In March 2007, a retired FBI agent named Bob Levinson, fretting about his income and his relevance, flew to the Iranian island of Kish. There he had arranged to meet an African-American convert to Islam known as Dawud Salahuddin, who had lived in Iran since 1980, the year he assassinated an enemy of the Islamic Republic in the foyer of a suburban Washington home. Levinson’s hope was to recruit Salahuddin as a spy, though Levinson was not one himself. He had a modest contract with the CIA, but not the part that runs agents. Things did not go well on Kish. Salahuddin was detained, and Levinson disappeared.
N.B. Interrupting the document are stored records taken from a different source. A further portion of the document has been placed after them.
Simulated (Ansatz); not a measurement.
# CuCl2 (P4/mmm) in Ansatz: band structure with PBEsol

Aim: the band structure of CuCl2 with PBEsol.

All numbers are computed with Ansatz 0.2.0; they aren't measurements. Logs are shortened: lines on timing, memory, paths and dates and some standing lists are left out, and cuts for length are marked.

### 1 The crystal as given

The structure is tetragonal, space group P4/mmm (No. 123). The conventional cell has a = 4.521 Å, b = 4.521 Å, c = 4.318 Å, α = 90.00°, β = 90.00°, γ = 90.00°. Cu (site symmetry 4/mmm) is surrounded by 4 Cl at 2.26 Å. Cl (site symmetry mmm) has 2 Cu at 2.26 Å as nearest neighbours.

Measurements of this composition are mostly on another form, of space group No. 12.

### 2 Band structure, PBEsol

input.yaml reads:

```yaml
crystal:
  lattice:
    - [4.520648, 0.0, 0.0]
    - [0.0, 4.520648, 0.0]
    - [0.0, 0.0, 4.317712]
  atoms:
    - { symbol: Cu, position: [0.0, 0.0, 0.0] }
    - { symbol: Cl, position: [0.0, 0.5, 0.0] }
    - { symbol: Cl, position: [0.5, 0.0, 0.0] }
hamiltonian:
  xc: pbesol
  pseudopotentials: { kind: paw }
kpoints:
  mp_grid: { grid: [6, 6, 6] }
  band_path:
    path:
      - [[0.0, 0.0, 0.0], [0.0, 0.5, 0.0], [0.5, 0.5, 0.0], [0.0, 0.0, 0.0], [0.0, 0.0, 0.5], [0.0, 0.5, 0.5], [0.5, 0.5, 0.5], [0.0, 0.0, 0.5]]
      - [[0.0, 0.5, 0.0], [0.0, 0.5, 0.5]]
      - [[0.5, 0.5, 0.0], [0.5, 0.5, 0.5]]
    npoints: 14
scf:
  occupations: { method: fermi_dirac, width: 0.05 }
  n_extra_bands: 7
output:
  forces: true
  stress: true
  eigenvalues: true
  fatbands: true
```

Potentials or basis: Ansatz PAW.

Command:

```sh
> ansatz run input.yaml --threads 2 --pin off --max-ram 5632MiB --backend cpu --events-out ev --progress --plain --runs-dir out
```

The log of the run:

In Missing Man: The American Spy Who Vanished in Iran, New York Times reporter Barry Meier provides a fine-grained chronology of the so-far fruitless efforts to persuade Iran to release Levinson, efforts that take in arms dealers, the U.S. National Prayer Breakfast, Russian oligarchs and an angry Kurd. There is a good deal of fumbling and no little intrigue, but nothing as compelling as the forces that moved Levinson to take the extraordinary risk that he did. In his emails and in the accounts of others, he emerges as an aging and cash-strapped former G-man who had a bunch of kids in college, and hopes of returning to the hurly-burly by impressing his enabler at the CIA, which Levinson calls “the pickle factory.”
Constructed as a nonfiction thriller, Missing Man is at its core a tragedy, Death of a Salesman in the Persian Gulf.